I recently had the opportunity to sit down with former Congresswomen from my home state of Missouri, Jo Ann Emerson. She currently calls Washington, D.C. home where she holds the title of first female CEO for the National Rural Electric Cooperative Association (NRECA).
“I am very excited to be selected by the Board of Directors of the NRECA to serve as their leader. But I consider myself more than a leader, I’m a listener. It’s what I did in my job on Capitol Hill. When you represent 42 million Americans, it’s really important to listen and meet the concerns of those members who are you bosses. And we can never forget that.”
The term ‘telling our story’ is nothing new in the agriculture community and Jo Ann agrees whole-heartedly. “We are concerned about our communities, we believe we have to be involved, engaged in economic and community development opportunities. It’s critical our communities are there for our children and we want to make them vibrant and strong.” Jo Ann said another goal of her’s is to meet the people where they are. In her short time at NRECA she has visited all but four states and also believes social media plays a big role in connecting to a younger demographic.
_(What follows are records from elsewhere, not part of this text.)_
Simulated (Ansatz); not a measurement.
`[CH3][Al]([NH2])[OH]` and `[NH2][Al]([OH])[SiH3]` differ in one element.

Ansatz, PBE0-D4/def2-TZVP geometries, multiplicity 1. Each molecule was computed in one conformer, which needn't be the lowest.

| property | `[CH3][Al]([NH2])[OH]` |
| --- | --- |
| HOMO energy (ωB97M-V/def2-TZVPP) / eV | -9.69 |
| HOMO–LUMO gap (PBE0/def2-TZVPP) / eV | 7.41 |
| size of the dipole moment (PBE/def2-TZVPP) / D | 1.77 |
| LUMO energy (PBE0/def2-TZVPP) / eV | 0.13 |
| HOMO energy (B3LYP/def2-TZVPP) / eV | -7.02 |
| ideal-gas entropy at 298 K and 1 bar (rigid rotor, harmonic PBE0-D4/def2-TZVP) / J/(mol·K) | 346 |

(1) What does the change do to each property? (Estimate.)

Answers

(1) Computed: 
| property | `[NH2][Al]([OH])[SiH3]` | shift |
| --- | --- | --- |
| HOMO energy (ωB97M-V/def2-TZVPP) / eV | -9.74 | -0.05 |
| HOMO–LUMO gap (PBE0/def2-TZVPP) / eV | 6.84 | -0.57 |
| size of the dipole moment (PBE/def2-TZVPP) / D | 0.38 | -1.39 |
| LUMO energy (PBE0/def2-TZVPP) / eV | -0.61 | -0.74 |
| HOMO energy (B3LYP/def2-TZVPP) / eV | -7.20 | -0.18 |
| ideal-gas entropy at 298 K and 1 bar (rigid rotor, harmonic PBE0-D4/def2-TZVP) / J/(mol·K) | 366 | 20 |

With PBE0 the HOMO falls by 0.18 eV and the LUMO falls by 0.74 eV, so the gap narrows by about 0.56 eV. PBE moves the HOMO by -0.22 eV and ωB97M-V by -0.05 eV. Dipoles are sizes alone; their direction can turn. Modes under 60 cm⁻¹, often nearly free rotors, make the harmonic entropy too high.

I wouldn’t be doing my job if I didn’t ask Jo Ann about rural broadband internet access since it is a very important topic that impacts my career. She said a lot of our rural cooperatives are working to provide high-speed broadband internet and the best thing about having that access is the ability to communicate. She feels strongly about empowering the stay-at-home mom to write a blog or the entrepreneur to strike out on their own. Rural internet is where those start. “The big companies like AT&T and Verizon are not going to come to our small, tiny rural communities. We have a good opportunity here that will change peoples lives once we do it.”